NEW YORK: The US dollar gained ground against major currencies including the euro and the Swiss franc on Tuesday after data showed a better-than-expected increase in labor market demand, indicating the Federal Reserve will likely take its time to cut interest rates.

The Republican-controlled US Senate passed President Donald Trump’s tax and spending bill, approving a massive package that would enshrine many of his top priorities into law and will add $3.3 trillion to the national debt. The bill will move to the House for final approval.

Federal Reserve Chair Jerome Powell had reiterated that the central bank plans to wait for more data before it starts monetary policy easing, but he did not rule out a July cut. Powell spoke at a central banking conference in Portugal.

The dollar pared losses against the Japanese yen and gained against the Swiss franc after Labor Department data showed job openings rose 374,000 to 7.769 million in May. It pared losses further against the yen and extended gains against the franc after the US Senate cleared the spending bill.
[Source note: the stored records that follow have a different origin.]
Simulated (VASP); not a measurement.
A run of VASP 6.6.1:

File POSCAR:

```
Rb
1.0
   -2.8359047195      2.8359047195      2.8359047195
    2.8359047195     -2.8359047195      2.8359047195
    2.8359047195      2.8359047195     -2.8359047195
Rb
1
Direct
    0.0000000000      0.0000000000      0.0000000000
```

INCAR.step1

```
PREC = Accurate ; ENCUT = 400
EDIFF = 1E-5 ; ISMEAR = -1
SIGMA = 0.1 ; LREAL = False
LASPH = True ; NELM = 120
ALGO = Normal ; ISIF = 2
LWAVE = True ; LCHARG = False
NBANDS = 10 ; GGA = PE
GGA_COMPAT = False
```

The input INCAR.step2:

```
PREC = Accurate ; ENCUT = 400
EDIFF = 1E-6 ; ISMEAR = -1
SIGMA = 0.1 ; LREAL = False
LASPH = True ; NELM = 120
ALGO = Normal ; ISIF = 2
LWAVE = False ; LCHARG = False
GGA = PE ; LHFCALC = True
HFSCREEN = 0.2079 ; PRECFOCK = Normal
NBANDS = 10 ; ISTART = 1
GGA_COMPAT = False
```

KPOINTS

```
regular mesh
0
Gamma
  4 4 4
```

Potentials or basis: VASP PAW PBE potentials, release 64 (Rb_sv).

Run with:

The dollar weakened 0.22% to 143.67 against the yen and was up 0.06% to 0.7925 versus the Swiss franc, compared with a drop of 0.46% and 0.28% respectively before the data. The euro was last down 0.20% at $1.176525 after being up 0.05% earlier in the day.

“It was the worst first half of the year for the US dollar index since 1973 with a lot of that weakness being driven by concerns about trade policy and concerns about a slowing economy,” said Matthew Weller, global head of market research at StoneX. “But I think on a very short-term basis we might be seeing the market get a little bit stretched here and I think there might be a case for a US dollar bounce as we move through July.”

The dollar index, which measures the greenback against a basket of currencies including the yen and the euro, rose 0.161% at 96.908 after being down 0.05% to 96.71. It is on track to snap eight straight sessions of losses.